Corporate News
Big shift in brokers’ fortunes
Trading at NSE. The market hit rock bottom last year under the weight of the global economic recession. Photo/FILE
Posted Tuesday, April 20 2010 at 00:00
The combination of electoral chaos and global recession that left a prolonged bear run on its tail at the Nairobi Stock Exchange is changing the fortunes of key players, giving rise to a new club of stock market barons.
Fresh stock market data indicates that as the emerging wave of recovery lifts all boats at the bourse, the dominance of the cabal that built its front seat status on political leverage is gradually waning, creating space for a new group to lead the queue.

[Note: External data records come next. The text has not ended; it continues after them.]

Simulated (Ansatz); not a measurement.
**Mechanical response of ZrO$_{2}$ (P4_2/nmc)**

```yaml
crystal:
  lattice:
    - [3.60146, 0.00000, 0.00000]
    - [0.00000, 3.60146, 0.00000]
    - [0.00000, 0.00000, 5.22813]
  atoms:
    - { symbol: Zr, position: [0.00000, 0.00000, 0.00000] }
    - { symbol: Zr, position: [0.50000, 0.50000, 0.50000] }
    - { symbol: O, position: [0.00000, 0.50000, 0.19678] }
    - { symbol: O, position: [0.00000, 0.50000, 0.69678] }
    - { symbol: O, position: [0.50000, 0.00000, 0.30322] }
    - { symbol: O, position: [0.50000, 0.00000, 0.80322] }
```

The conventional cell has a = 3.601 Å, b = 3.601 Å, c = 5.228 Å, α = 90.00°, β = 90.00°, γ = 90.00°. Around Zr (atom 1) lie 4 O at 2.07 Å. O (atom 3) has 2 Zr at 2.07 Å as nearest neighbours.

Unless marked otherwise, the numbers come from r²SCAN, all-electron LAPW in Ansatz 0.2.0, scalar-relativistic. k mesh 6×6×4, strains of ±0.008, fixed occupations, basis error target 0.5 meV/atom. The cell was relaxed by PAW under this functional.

Market watchers however say that unlike the 2005-2007 stock market boom that gave rise to leveraged growth in the club of stockbrokers and investment banking, the emerging barons
are the product of well-managed organic growth whose main driver is the growing demand for value added services such as detailed market research, quick execution of transactions, and personalised customer feedback.
With the market activity having slipped from the hands of retail traders into the tight grip of institutional and foreign investors, Kestrel Capital, African Alliance, Apex Africa and Afrika Investment Bank are emerging as the new kids on the block that are controlling billions of shillings worth of equities being bought and sold at the Nairobi bourse.
Although the big players such as Faida, Dyer and Blair, Standard Investment Bank remain profitable, market insiders say formerly fringe players such as CfC Stanbic Investment Bank, Sterling and Renaissance Capital are staking a claim to a piece of the pie, and earning millions of shillings in commissions.
NSE’s trading data shows that Kestrel Capital, Dyer & Blair, CfC Stanbic Financial Services, Apex Africa and Standard Investment Bank respectively topped the leader board in equity transactions in the first quarter of the year accounting for 62 per cent of all trades.
But another crop of players including Sterling and Renaissance Capital have been riding the recovery wave to sit at the gates of the leaders’ club.
Out of the Sh37.8 billion worth of shares traded in the first quarter of this year, Kestrel Capital’s share of the transactions was worth Sh5 billion, Dyer & Blair Sh4.8 billion, CfC Stanbic Sh4.7 billion, Apex Africa Sh4.6 billion while Standard Investment moved Sh4 billion worth of equities.
Higher turnovers
Analysts said higher turnovers at the bourse are signs of improved market activity that should translate to bigger revenues for stockbrokers and investment banks at the end of the year.
How the players will turn this income into profits in a trading environment that is now under deeper scrutiny by the regulators remains the acid test for stockbrokers and investment banks.
Last year as the market hit rock bottom under the weight of the global economic recession and its ripple effects on the key sectors of the Kenyan economy such as tourism and horticulture exports, nearly all the brokerage firms reported a steep decline in both earnings and revenues that left many in the loss-making territory.
Revenues from fees and commissions fell by 58 per cent from Sh3.4 billion in 2008 to Sh1.4 billion last year cutting the industry’s pre-tax profits by 32 per cent from Sh2.5 billion in 2008 to Sh1.7 billion.
Out of the 18 firms with brokerage licenses, only three – Afrika Investment Bank, Apex Africa and African Alliance – reported an increase in pre-tax profits.
Half of the 18 firms realised marginal profits while the other half finished in the loss-making territory.